A few years ago, in a dense megalithic area bordering Portugal in granite-paradise Western Iberia, as I was looking for the many dolmens there, I found two huge stone Eggs of incredible proportions opposite a megalithic Phallic Stone (called the Donkey's Penis). This part of the world is particularly wild, and when I walk through it on my own, I get a deep sense of Fear and Awe.
Fear of what may lie there in the wild - wild animals, hostile weather, a stream that is too wide to cross or any strange sounds.
And Awe of the incredible smell of Ancientness that soaks some parts of the landscape, unchanged and uninhabited for millenia.

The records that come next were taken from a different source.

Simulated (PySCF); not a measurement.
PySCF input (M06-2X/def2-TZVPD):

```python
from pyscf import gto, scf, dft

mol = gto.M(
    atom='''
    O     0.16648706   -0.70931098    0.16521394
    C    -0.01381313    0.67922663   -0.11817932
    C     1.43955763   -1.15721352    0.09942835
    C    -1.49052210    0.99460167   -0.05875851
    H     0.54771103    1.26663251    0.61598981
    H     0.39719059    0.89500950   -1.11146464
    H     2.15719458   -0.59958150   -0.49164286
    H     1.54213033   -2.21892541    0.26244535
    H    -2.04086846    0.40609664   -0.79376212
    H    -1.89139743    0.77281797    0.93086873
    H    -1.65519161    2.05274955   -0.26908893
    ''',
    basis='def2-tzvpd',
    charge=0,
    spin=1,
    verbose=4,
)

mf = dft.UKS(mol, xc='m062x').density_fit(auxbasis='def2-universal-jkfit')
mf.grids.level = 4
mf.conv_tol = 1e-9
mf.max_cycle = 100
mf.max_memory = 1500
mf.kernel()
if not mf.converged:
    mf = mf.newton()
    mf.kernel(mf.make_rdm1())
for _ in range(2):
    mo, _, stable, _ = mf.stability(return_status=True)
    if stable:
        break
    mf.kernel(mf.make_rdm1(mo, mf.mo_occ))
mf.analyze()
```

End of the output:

Now I know that about 140 of these stone altars are scattered throughout Western Iberia, as well as along the Ebro river (which contains the Ibr- prefix that gives name to the land). Although the relatively more famous of these stone altars -like Ulaca- were chiefly Celtic mountain strongholds, there is the possibility that these solar temples in axial/oracle positions, were taken over by proto-Celtic / Indoeuropean tribes (i.e.Keltic) as they arrived in Europe some time in the Bronze Age and that they belonged to an earlier cult. Cupmarks and water channels, like in other European instances, and the survival until recent of ‘superstitions’ (i.e. of pre-christian cults) by the locals (as well as the usual christianization of the stone with crosses on top) are not uncommon (there is ample historical documentation on pre-Roman ‘superstitions’). Now, does anyone have any evidence of these stone altars anywhere else?

The biggest passage grave in Iberia, that lies remote and unvisited, is called Lacara, also in the West, possibly an ancient “L’Kaer”. Has anyone seen the decorated stones of Kermanian / Kervadel in Brittany and is there any relationship here? What is amazing about that place is that it has another undug tumulus nearby that may contain a twin dolmen, as well as a big stone altar in the centre of this sacred landscape (formed by twin temples served by the Lacara river); it's a big natural round Egg-boulder, with rock-cut steps (usually on its north side and cupmarks at the top) which acts as a topo-astronomical omphalos in the area, controlling the view of FOUR mountain tops in the four cardinal points of the horizon.